05 on Indexes the Differences Between Offset Index and Timestamp Index

05 On Indexes The Differences between Offset Index and Timestamp Index #

Hello, I am Hu Xi. Today, let’s continue talking about indexing.

In the previous lesson, I focused on teaching you about the abstract parent class of indexing in Kafka’s source code, AbstractIndex. I analyzed the general object structure of the AbstractIndex class and introduced the community’s improved version of binary search algorithm applied to Kafka indexing.

As mentioned before, there are three types of indexes in Kafka: Offset Index, Timestamp Index, and Aborted Transaction Index. Compared to the last type of index, the first two types of indexes are more commonly seen. Under Kafka’s data path, you must have seen many files with the .index and .timeindex extensions. I wonder if you have ever had this question: “What are these files used for?” Now I can tell you clearly: the .index file is Kafka’s Offset Index file, while the .timeindex file is the Timestamp Index file.

So, what are the purposes of the Offset Index and Timestamp Index? What are the differences between them? Today, I will reveal the answers to these questions for you.

Offset Index #

When studying any type of index in Kafka, we need to pay attention to two questions:

  1. How are the entries in the index defined?
  2. How do we write new entries to the index?

You may be wondering, “Wait a minute, don’t we need to care about how to query the index?” Of course we do! In the previous lesson, didn’t we talk about the application of the binary search algorithm in the index? If you feel a bit rusty, you should review it quickly.

Now, let’s first look at the definition of the index entries.

Definition of Index Entries #

The offset index, also known as OffsetIndex, is a seasoned component. If I remember correctly, Kafka started to be widely used in China in the 0.8 era. Since then, OffsetIndex has been around. Whenever a consumer needs to read messages starting from a specific position in a topic partition, Kafka uses the OffsetIndex to directly locate the physical file position, thereby avoiding the expensive I/O operations caused by reading messages from the beginning.

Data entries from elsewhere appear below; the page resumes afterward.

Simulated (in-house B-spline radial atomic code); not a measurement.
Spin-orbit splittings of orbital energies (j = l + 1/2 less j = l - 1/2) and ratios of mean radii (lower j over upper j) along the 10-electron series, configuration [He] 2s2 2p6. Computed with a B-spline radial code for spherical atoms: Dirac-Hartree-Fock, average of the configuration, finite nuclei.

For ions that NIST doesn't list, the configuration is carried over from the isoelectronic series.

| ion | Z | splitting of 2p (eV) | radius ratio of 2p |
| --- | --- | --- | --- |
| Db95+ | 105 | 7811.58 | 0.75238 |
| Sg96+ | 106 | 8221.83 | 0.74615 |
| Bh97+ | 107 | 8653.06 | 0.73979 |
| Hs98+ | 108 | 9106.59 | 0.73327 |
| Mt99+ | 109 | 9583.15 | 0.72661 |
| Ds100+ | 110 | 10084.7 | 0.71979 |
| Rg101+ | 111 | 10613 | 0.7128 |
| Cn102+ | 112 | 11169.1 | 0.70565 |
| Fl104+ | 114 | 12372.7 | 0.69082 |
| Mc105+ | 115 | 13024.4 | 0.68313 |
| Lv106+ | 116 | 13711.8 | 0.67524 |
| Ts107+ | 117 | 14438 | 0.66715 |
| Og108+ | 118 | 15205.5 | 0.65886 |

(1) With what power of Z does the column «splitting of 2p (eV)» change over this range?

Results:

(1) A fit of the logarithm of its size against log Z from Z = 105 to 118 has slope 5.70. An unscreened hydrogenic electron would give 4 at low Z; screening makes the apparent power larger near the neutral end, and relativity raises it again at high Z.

In the previous lesson, I mentioned that different index types store different pairs. For the OffsetIndex, the key is the relative offset of the message, and the value is the physical file position of the first byte of that message in the log segment file.

Let me explain the meaning of the relative offset in detail. Do you remember the abstract method entrySize in the AbstractIndex class? It defines the number of bytes used by a single entry. For the OffsetIndex, the entrySize is 8, as defined in OffsetIndex.scala:

override def entrySize = 8

Why 8? The relative offset is an integer occupying 4 bytes, and the physical file position is also an integer, likewise occupying 4 bytes. Therefore, the total is 8 bytes.

What about the value of the relative offset? We know that the message offset value in Kafka is a long integer, which should occupy 8 bytes. However, Kafka has made some optimizations when storing the pairs in the OffsetIndex. Each OffsetIndex object already saves the starting offset of the corresponding log segment object when it is created. Therefore, the OffsetIndex entry does not need to store the complete 8-byte offset value. Instead, it only needs to store the difference (delta) from the starting offset, which can be accommodated by an integer. This design allows each OffsetIndex entry to save 4 bytes.

Let’s take a simple example. Suppose an index file has 1000 index entries, using the relative offset value can save about 4MB of space. Isn’t that a cost-effective approach?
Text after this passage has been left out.